Strangers in the Night

While walking down the street late one December evening, I crossed paths with yet another New York City cad. I was carrying three bags of groceries. Comfortably encased from my calves to my cheeks in a long winter coat, I felt like an anonymous winter warrior.

Two bags were slung over my right shoulder; one over my left; I was tilted to one side like a granny and could have been anywhere from 19 years old to 92. But I was 29 and almost home when a van drove slowly past me. The driver’s window was rolled down like it was July and his left arm filled the space where the glass should have been.

“Hola, sweetie,” he shouted. I looked around and I was alone. He was talking to me. He was assaulting me in two languages, just to make sure I understood his prurience.

I kept walking. He had slowed to a stop just two cars back from the traffic light on the corner. I was still within his sights. I crossed the street and walked past my apartment building so he wouldn’t see where I lived.

When the light changed, he drove straight away, down the block, maybe turning right or left, I couldn’t be certain, and my thoughts drifted back to dinner plans: mashed potatoes, a small steak, some onions, something simple because money is tight.

He didn’t come to mind again until yesterday afternoon, when in broad daylight I crossed the same street headed home. The sun was high, it was almost one o’clock. I’d just had coffee with my best friend; also 29. We talked about men, one-night stands and varicose veins. We poured honey in our cups, getting sticky, both avoiding sugar for different reasons. I’d had a fine time, chatting as women do about nothing and everything all at once. I was feeling about as content as any woman could in a cold January.

And then I remembered van man. I remembered how men who holler from vans can always tell that you are a woman even though your only visible body part is your forehead. I remembered how I was neither bothered nor terribly upset after van man shouted at me. I remembered how what he had said had seemed stranger than the fact that he had said anything at all. Hootin’ and hollerin’ is normal; men can be a lascivious lot.

When I was in my early twenties I used to smile when I received ‘compliments’. I even referred to comments from men I’d never met as ‘compliments.’ I suppose I was encouraging them without realizing it.

When I was 25 or so, I tended to yell back. Once, a pack of teenage boys were shooting insults at my best friend and me from behind us. So first we walked to the other side of the street, not far enough away in hindsight, then we started flinging insults back. Almost ten years older than they, we females were outnumbered and therefore in danger. Or that’s what the boys wanted us to believe. One encouraged me to suck his dick. I said, I would if he had one. We’d never met before that side street and yet so much hate was tossed around that we might have seemed to yet another stranger to be bitter ex-lovers reunited by fate or hard luck.

But van man and I had a mutual understanding. Once van man’s stare returned to his dashboard, his grubby steering wheel, the turn signal, we both moved on. Though I’ve turned his words into dialogue, I know for certain he will never read them, and even if he does he will almost positively never hear my voice. He never saw me, actually. Not my love of Nerds and recycling; not the two or three gray hairs that have started to grow from the center of my forehead.

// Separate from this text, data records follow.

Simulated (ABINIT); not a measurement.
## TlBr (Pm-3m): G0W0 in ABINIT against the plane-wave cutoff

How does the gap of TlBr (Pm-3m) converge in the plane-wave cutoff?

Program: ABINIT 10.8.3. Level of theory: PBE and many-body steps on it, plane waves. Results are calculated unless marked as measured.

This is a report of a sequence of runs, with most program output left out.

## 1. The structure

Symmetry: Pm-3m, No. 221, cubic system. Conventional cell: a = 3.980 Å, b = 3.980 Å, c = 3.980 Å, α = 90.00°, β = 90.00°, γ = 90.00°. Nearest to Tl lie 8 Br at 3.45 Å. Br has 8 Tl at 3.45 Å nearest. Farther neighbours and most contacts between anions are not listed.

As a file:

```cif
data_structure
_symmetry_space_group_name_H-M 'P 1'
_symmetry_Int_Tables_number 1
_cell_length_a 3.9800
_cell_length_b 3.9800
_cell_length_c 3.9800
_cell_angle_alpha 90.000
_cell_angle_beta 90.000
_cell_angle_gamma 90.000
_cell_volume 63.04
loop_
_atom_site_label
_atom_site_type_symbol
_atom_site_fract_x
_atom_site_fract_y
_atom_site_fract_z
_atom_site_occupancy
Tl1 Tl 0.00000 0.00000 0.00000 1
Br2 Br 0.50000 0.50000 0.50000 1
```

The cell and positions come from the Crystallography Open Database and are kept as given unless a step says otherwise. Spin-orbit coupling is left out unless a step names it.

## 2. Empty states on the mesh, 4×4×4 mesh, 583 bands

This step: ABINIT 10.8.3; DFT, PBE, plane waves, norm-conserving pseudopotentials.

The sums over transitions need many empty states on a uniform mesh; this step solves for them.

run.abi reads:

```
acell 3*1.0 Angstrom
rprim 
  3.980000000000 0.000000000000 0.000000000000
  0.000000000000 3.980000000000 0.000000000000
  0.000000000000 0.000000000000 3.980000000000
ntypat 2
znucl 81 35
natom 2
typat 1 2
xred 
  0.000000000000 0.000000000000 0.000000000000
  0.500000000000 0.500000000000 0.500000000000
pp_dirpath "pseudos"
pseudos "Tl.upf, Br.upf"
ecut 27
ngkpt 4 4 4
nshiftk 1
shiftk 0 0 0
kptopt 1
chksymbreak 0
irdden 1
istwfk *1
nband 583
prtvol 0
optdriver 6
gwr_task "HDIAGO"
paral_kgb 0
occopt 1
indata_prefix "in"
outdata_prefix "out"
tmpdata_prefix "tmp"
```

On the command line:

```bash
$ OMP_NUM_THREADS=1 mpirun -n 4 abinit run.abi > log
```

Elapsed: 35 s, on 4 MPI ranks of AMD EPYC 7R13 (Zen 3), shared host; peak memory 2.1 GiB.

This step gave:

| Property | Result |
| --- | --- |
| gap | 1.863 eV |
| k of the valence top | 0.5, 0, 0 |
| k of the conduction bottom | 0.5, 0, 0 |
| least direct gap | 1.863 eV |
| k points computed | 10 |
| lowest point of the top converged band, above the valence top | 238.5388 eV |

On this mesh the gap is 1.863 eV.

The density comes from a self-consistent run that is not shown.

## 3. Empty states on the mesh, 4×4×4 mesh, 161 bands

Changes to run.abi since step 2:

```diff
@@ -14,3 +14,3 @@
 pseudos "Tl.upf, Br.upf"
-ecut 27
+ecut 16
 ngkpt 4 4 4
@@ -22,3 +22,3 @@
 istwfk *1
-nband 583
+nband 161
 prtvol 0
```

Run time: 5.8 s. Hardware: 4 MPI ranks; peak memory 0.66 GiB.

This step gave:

He saw woman. He saw weak.

Nor did I see him. His love of –, his addiction to –; all assumptions. Nor did I weigh the possibility that he genuinely felt some love for me in that moment. Perhaps that was his good deed for the day. Perhaps he normally throws in some profanity. Perhaps he was being nice.

We looked beyond each other, through each other, seeing others like statues or place markers of individuality.

His ears do not register “woman” and I sing too sweetly for the dogs.